The Senate's Unanimous Vote to Let 9/11 Victims' Families Sue Saudi Arabia

The bill now goes on to the House, but President Obama has vowed to veto it, citing potential risk to Americans serving overseas.

Timothy A. Clary / Reuters

A bill that would allow the families of 9/11 victims to sue Saudi Arabia for any role in the attacks is one small step closer to law Tuesday, after the Senate passed it unanimously. The bill goes on to the House, but the White House has promised to veto it.

So far, there’s been no public information linking the Saudi government to the attacks. But there are 28 pages of documentation from a congressional inquiry, which are said to detail links between Saudi officials and the hijackers. The Obama administration, pressured by former Senator Bob Graham and the families of victims, has promised to release those pages soon, though it hasn’t given a date yet. (Other officials suggest the pages may not really offer much of a smoking gun at all.)
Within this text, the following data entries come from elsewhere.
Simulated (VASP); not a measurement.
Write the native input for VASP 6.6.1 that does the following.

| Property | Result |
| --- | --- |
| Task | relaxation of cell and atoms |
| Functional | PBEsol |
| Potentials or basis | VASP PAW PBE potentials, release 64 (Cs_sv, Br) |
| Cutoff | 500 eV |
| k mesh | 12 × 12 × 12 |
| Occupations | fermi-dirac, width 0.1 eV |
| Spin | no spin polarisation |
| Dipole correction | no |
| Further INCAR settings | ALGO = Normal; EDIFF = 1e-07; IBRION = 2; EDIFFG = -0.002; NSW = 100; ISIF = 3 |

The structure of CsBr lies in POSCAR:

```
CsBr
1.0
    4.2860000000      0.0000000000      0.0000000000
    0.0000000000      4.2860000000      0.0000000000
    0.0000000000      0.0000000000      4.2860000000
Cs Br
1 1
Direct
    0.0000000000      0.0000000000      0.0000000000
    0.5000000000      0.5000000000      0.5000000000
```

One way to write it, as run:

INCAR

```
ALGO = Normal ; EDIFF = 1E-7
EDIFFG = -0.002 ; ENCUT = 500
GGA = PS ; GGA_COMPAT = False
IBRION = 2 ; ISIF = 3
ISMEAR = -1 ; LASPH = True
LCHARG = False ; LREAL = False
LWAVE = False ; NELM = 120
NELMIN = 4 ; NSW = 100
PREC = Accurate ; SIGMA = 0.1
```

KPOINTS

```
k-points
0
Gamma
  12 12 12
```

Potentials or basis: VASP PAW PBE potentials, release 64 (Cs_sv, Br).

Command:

In a statement, the families of several 9/11 victims applauded the Senate’s passage of the measure:

The American people, as well as our families, deserve the truth about 9/11 and those responsible deserve to be held to account.  JASTA promises us the truth, accountability and a strong warning that the United States finally will stand behind its promise of justice to those who were injured and the survivors of the three thousand children, mothers, fathers, wives and husbands who were murdered in our homeland on 9/11.

But the White House has remained staunchly against the bill. While Obama has broken with the Saudis on key issues recently, administration officials warn that the proposed law could expose U.S. officials and members of the armed forces to prosecution overseas. That means that even if the House follows suit, the bill’s path to law remains a tough one.